And it was in the nineteenth century that confrontational politics was born with the growth of a modern two party system personalised in the parliamentary battles between Benjamin D’Israeli for the Conservatives and William Gladstone for the Liberals. The century ended with endless debates on the Irish Question which dogged British politics on and off up until the current day. World Wars spattered the subsequent history disrupting much of the social and economic life of the UK.

The transition to Commonwealth from Empire was relatively peaceful in comparison with the experience of other imperialist nations. Indeed the immediate post Second World War era was characterised by a high degree of superficial consensus between the two main parties Conservative and now Labour which had replaced the Liberals in the 1920s, a decade which had witnessed worker strife and a general strike.

With the radical Labour government of 1945 a programme of state ownership and the foundations of a welfare state was laid which was not questioned by successive governments. There was little to distinguish between the Conservatives and Labour and a high degree of Consensus Politics.

For the Conservatives this era of consensus was easily integrated in their philosophy of One Nation politics. Led by Harold MacMillan who represented a northern constituency that had suffered in the Great Depression of the 1930s, the Conservatives were keen not to return to the days of unemployment where the jobless could not claim social or health benefits. The welfare orientated cradle to grave society was largely unchallenged.

That’s not to say everything was so cosy in the political scene. In fact the 1960s saw the beginnings of a strong anti-establishment elite politics which has continued until the present day.

With the anti-war movement in the 1960s and 1970s an unswerving belief in the USA also cracked.

The 1970s saw strikes and labour unrest and an early election in winter. The crisis continued throughout the 1970s culminating in a minority government, nail biting votes in parliament and finally a loss of confidence vote by one in 1979 and an election which was won by Margaret Thatcher.

Any consensus had vanished with attacks on the miners and trade unions manifest in bitter clashes with the police which shocked voters at home and abroad.

Throughout all this the troubles in Ireland raged and threatened the mainland as bombs exploded, even rocking the Tory party conference leading to deaths and the maimed.

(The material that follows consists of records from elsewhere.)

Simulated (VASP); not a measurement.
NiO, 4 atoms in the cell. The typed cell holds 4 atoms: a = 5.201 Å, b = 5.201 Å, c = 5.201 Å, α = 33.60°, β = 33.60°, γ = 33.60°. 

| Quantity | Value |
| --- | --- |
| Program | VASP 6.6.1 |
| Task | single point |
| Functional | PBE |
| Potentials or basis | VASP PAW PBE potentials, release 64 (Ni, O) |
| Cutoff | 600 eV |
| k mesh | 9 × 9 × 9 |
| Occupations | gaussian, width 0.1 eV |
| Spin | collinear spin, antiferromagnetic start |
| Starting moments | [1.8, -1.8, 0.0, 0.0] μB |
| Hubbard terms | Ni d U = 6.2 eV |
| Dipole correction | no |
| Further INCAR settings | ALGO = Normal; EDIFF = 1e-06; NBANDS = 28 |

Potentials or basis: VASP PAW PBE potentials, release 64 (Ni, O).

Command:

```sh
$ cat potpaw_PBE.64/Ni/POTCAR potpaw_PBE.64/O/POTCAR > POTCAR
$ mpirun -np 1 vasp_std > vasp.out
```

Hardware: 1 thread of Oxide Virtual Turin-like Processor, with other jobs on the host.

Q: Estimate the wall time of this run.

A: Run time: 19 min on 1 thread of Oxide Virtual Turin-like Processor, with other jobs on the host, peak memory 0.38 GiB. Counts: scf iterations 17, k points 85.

Poll tax riots characterised the last phase of Thatcher’s government which had also for once and for all alienated voters north of the border in Scotland.

In 1990 came John Major who was to be bedevilled by the eternal question of Europe as the EU moved closer together via treaties such as Maastricht hotly debated in the British parliament. Demands for a referendum on membership were brushed off for fear of losing the argument in the wake of anti-EU sentiment expressed in other countries.

By 1997 the UK was ready for a social reform project headed by Labour’s Tony Blair promising education and more money for welfare, but he was badly derailed by involvement in the Iraq War which cemented the by now largely widespread feeling of disillusionment in politics and distrust in parliament and politicians.

With the financial crisis of 2008 the foundations of the economy and banking system were hit and came within a whisker of collapse damaging further belief in the Labour government’s capacity to run the economy.

But with David Cameron came a new phase in politics and formation of a coalition government with the Liberal Democrats. It was tempered by compromise, a rare quality in the British political culture. There was a clear structure for ironing out tricky problems before they came to parliament and an acceptance that the coalition partners could on occasions vote different ways without precipitating the collapse of the government. A Fixed-term Parliaments Act was passed to assist this which has recently held up an early election and contributed to the disastrous Brexit blockage in the House of Commons.

Brexit further opened wounds long festering in the UK including the disillusionment with the Establishment, the gulf between rich and poor, North and South and between the Four Nations. For one-nation Toryism had been replaced by growing identities in Northern Ireland, Scotland and Wales.

The peace process in Northern Ireland was a contribution of not only Tony Blair but the international community including at the time the EU and the USA, external actors which today are unable to facilitate dialogue.

Brexit was also the product of a failure of representative democracy – which for many was no longer representative of them. Neither those in Northern England nor those in Scotland who felt a Tory government in London governed in its own bubble of self-indulgence was seen as truly representative. The disconnect between those governing and the governed had grown despite vast efforts to bring politics to the people via referendum, regionalism, devolution and parliamentary reform.

The focus of Brexit negotiations on Northern Ireland accentuated the fears of those on the island of Ireland where each side claim that the Good Friday agreement of 1998 has been breached.

Today the UK faces a choice in the upcoming election between two different sets of ideologies and conceptions of where the country should be going. It offers voters a choice instead of more of the same but it runs the risk of leading to a government in which half of the country feel let down.

In the past institutions such as parliament, the Monarchy, the Church of England have provided integration and stability. All these have faced challenges and have struggled to provide answers.

Conflict has not been unique to the culture of Britain but rarely has it been so raw as today. Even with Brexit resolved it is unlikely that the wounds opened will be closed.